Winning Basketball Helps Fill Area Gyms
Sunday, February 5, 2006
The phones inside the Georgetown ticket office started ringing the Monday following the Hoyas' thrilling upset of undefeated Duke. They've rarely stopped in the two weeks since.
"Everyone was all of a sudden interested," said Kim Frank, the director of marketing and ticket operations for the Georgetown athletic department. "Everything's been nonstop since."
In this crowded urban market, men's college basketball teams compete for fans not only against each other, but against the Wizards and Capitals, and even a vibrant high school basketball scene. But nothing draws fans like success, as the 17th-ranked Hoyas -- along with No. 10 George Washington and George Mason -- are finding out this season. All three teams are enjoying success on the court, and that is being reflected in the stands.
"No question there are many options," said Bob Zurfluh, an assistant athletic director (marketing and promotions) at George Washington. "Your thirst for basketball can be resolved in a lot of different ways."
In its fourth season at Comcast Center, Maryland continues to set the standard in the area, attendance-wise, but the Terps are far from alone in their popularity. Consider last Saturday: Georgetown played at noon, and George Washington, George Mason and American all tipped off at 2 p.m. Georgetown drew 12,016 fans, its second-largest crowd of the season, to MCI Center. George Washington (sellout of 5,000), George Mason (6,627) and American (1,863) each played before their biggest crowds of the season. And all four home teams won.
"That just goes to show you that this is a very strong college basketball, or basketball, market," Zurfluh said. "But with all these programs -- pro, college, high school -- you really need that extra ink to get on people's radar screens. There's so much going on in this area, it's difficult to separate yourself unless you do have that exposure."
The Colonials, who have the area's best record (17-1) and highest ranking (10th), certainly don't suffer from a lack of exposure. But it's only been in the last three weeks that attendance at Smith Center has picked up. The Colonials are averaging 4,200 fans over the past three games, nearly 1,500 more than they were during the first seven games of the season.
Attendance lagged during the Colonials' nonconference schedule -- which featured opponents such as Kennesaw State and Florida International -- and the school's winter break. GW expects to draw anywhere from 1,600 to 2,000 students per game, which means that when the students aren't on campus, attendance suffers.
"We need to do more marketing during the times when the students are on holiday," Zurfluh said. Now that the students are back, Zurfluh expects Smith Center to be close to capacity for the rest of the season.
George Mason (16-5) entered the weekend tied for first place in the Colonial Athletic Association and is making a case for an at-large NCAA tournament berth, but the Patriots labor in the shadows of their nationally-ranked neighbors.

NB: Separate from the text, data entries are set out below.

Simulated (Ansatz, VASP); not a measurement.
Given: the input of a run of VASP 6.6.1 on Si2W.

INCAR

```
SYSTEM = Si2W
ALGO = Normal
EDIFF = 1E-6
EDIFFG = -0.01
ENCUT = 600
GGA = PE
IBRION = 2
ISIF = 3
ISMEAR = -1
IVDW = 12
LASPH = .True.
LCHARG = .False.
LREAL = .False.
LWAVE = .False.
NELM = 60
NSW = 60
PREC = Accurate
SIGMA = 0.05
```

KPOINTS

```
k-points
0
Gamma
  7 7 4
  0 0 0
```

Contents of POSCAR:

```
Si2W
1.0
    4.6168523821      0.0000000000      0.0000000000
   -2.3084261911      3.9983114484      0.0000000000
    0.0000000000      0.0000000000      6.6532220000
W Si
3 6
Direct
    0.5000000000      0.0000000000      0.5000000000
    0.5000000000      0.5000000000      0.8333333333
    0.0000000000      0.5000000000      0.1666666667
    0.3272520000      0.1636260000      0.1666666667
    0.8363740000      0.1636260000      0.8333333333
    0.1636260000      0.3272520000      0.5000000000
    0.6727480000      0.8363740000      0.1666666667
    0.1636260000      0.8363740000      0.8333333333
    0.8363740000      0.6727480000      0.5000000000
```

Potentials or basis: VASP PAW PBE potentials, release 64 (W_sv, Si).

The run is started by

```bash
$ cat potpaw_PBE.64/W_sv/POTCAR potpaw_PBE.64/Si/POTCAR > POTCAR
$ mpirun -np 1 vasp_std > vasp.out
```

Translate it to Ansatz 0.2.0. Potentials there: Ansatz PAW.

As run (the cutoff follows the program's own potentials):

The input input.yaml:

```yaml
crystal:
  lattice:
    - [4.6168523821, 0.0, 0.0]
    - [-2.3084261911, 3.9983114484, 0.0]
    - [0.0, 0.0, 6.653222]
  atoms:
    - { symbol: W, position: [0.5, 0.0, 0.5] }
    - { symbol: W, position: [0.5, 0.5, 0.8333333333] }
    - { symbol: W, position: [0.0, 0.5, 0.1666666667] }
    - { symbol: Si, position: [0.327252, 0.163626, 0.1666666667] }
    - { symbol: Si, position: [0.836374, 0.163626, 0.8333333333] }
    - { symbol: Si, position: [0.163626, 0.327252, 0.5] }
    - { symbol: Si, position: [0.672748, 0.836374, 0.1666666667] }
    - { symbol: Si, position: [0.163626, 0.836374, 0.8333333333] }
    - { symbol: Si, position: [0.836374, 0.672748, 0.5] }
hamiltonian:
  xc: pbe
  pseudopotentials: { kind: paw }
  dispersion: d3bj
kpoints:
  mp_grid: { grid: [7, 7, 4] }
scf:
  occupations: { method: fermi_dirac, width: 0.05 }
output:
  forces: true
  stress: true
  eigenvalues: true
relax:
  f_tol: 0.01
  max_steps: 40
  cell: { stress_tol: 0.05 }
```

"That does create a bit of a challenge," said Andy Ruge, an associate athletic director of marketing and external affairs at George Mason. "But just think about how many people watch college basketball in this area -- that's just awesome. When you put on a good product, people are going to come. I think that's why we did so well [last Saturday]. We're not ranked in the top 25, but people heard we're a good team."
The Patriots are averaging 600 more fans than they were at this point a year ago, and they still have some of their biggest draws -- a homecoming game against Towson and a game against James Madison -- left on their schedule. The athletic department has set an attendance goal of 5,000 fans per game, which would place it among the top 100 schools nationally.